Slovenia is not Cyprus!
by George Hatjoullis
Slovenia is not Cyprus. At least it was not until the Cyprus bail-in took place. Now every member state in the eurozone is potentially like Cyprus. It rather depends on which decision model one believes operates; probability or uncertainty.
In the probability model all risks are known and quantifiable. This model predicts that Slovenia is unlikely to have a sovereign debt crisis or banking crisis or need assistance from the ESM. Or so some assert. A notable exception is Moody’s, the rating agency, which has downgraded Slovenia as a borrower from Baa2 to Ba1 and put the eurozone member state on negative watch. In other words, any other rating change is likely to be another down grade. Even in the probability model there is room for different probability assessments; a little uncertainty.
In the uncertainty model (or the real world as I like to call it) anyone exposed to Slovenia sovereign debt or banking must be having a hard think here. Slovenia is constantly in the media with talk of financial problems and Moody’s, which knows a thing or two about quantifying risk, calculates that the situation is drifting in the wrong direction. The inhabitants of the uncertainty world cannot calculate probabilities and have a sneaking suspicion that they have imperfect knowledge of the risks. Moreover, the constant assertion that Slovenia is not Cyprus is beginning to make many a little uneasy. The lady doth protest too much, methinks.
A Slovenian with a bank deposit above euro 100k may be forgiven for looking at Cyprus and wondering how much of special case it is. The European Banking Union is not yet in place but the prospect of including bank bail-ins is almost certain. This same Slovenian has the option of placing any excess euro funds with a bank in another member state. This is not a costless exercise but it is possible because, well, it is a monetary union!
Of course, if all Slovenians suddenly shifted uninsured funds to non-Slovenian jurisdictions then the much feared bank failure could be precipitated. The Emergency Liquidity Assistance from the ECB to Slovenian banks would suddenly jump. Moreover, ironically, in any consequent bank resolution there would not be any uninsured deposits to bail-in. The ESM would need to provide all bank recapitalisation.
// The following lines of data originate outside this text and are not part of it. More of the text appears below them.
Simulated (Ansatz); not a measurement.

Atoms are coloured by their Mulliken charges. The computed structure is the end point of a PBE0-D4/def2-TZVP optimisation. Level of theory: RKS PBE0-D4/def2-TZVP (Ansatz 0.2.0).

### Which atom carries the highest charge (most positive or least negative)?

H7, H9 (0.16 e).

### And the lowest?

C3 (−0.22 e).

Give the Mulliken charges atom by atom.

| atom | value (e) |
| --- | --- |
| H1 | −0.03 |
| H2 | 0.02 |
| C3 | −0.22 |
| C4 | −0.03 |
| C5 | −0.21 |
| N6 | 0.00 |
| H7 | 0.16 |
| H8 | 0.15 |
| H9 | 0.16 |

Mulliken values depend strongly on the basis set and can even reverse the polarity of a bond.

An individual Slovenian with imperfect knowledge of the risks and the Cyprus example to hand might quite rationally shift uninsured funds out of Slovenia and into neighbouring jurisdictions even if she/he judged the risk of crisis to be low. The reason is that the consequences of a bail-in would be severe and it is possible, for a price, to avoid the risk. What is rational for an individual is not rational for all (often the case) as, if everyone does this, the probability of a banking crisis increases. Nevertheless, rational individuals operating under the uncertainty model might well take such risk aversive action and the reason is precisely because the Cyprus bail-in took place. The troika made Slovenia, and potentially all member states, a little more like Cyprus by their actions. They set a precedent, of which rational individuals will have taken note.
I know nothing of the specific situation of Slovenia as a sovereign or its banking system. These comments are not based on a probability assessment. These comments are merely an illustration of a how a rational individual might act to avoid a seriously adverse outcome even if he/she is reassured that the probability of the outcome is very small. It is an illustration of rational behaviour under uncertainty. It applies to measles and global warming as well as finance.
To complete the illustration please re-read (or read) my earlier blog; Cyprus bail-in; a surprise?. In this blog I demonstrate that there was a great deal of public information to warn depositors in Cypriot banks that a bail-in was a material risk. Some heeded the warning as is evidenced by deposit outflows. However, rather more did not heed the warning otherwise there would have been nothing to bail-in. The reason they did not heed the warning is because there was no precedent.
The good news for Slovenia is that it is unlikely the troika would be foolish enough to allow any further bank bail-ins prior to a fully fledged banking union being in place. Imagine what would happen if Slovenian banks were bailed-in at the expense of uninsured depositors. Under the uncertainty model any uninsured deposits in any suspect banking jurisdiction would suffer a major deposit outflow. Then where would the eurozone be.? So ultimately keeping uninsured deposits in the Slovenian banking system is an act of faith in the good sense of the troika.